Long-term readers of this blog may know of my fondness for something which has come to be known as ‘junk’ food. There are two reasons for this: (a) that I don’t believe it’s junk at all, and (b) that I love to piss off the politically correct.

When I moved from the United Kingdom to live in the United States two years ago, I was faced with a horrible dilemma. And that dilemma concerns junk food. There simply wasn’t enough good junk food. American chocolate sucks. Those US citizens who have visited the British Isles will instantly be aware of this, since Cadbury’s Dairy Milk and related products from Britain taste like a chunk of heaven compared to the more acrid taste of Hershey’s familiar to most Americans. So I have been forced to take extreme measures: when I visit the UK or have friends or family visit me from the UK, I make sure to have several months’ supply of Cadbury’s chocolate in the luggage. A man must survive, you see.

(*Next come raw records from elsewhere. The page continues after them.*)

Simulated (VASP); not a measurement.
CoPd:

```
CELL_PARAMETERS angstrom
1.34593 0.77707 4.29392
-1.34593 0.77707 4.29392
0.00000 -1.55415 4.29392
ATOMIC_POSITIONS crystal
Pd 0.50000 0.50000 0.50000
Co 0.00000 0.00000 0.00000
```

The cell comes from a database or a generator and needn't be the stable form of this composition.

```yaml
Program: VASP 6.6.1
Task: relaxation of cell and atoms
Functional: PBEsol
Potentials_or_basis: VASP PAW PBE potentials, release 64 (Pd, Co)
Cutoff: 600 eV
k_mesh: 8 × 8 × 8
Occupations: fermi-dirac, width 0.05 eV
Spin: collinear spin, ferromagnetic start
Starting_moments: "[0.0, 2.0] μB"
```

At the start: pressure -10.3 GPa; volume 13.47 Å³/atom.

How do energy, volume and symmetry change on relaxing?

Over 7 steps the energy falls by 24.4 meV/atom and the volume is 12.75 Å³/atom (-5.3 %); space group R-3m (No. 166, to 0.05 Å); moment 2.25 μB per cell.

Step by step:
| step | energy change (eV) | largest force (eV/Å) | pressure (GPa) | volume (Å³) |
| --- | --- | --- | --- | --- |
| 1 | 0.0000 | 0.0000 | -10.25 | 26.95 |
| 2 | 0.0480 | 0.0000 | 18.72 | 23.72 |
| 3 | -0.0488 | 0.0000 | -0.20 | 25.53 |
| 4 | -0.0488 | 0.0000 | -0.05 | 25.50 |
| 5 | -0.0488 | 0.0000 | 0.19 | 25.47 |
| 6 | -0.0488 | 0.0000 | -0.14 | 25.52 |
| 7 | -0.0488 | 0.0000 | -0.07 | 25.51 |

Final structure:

The Cadbury family were people that would have confused the contemporary Left. John Cadbury was a Quaker who felt that alcohol was a major cause of societal ills among working people; he saw cocoa and chocolate as an alternative to alcohol. He led a campaign to ban the use of climbing boys to sweep chimneys. He was a leader against animal cruelty, forming the Animal Friends Society, a forerunner of the Royal Society for the Prevention of Cruelty to Animals. He was a pioneer in employee welfare and labour relations. His was the first company to introduce the Saturday half-day holiday and to close on bank holidays. He established one of the first democratic unions which dealt with working conditions, health, safety, education, training, and the social life of the workers. Now here’s a man whose life story could send leftists into mental wards: he championed social reform AND HE MADE JUNK FOOD.

Great junk food. I mean, Cadbury’s Dairy Milk is nothing short of delectable. Capitalism never tasted so good. So it has always bewildered me that there is such short supply of the stuff in the United States, where the chocolate tastes like its secret ingredient must be underarm sweat or goat-cheese vinaigrette.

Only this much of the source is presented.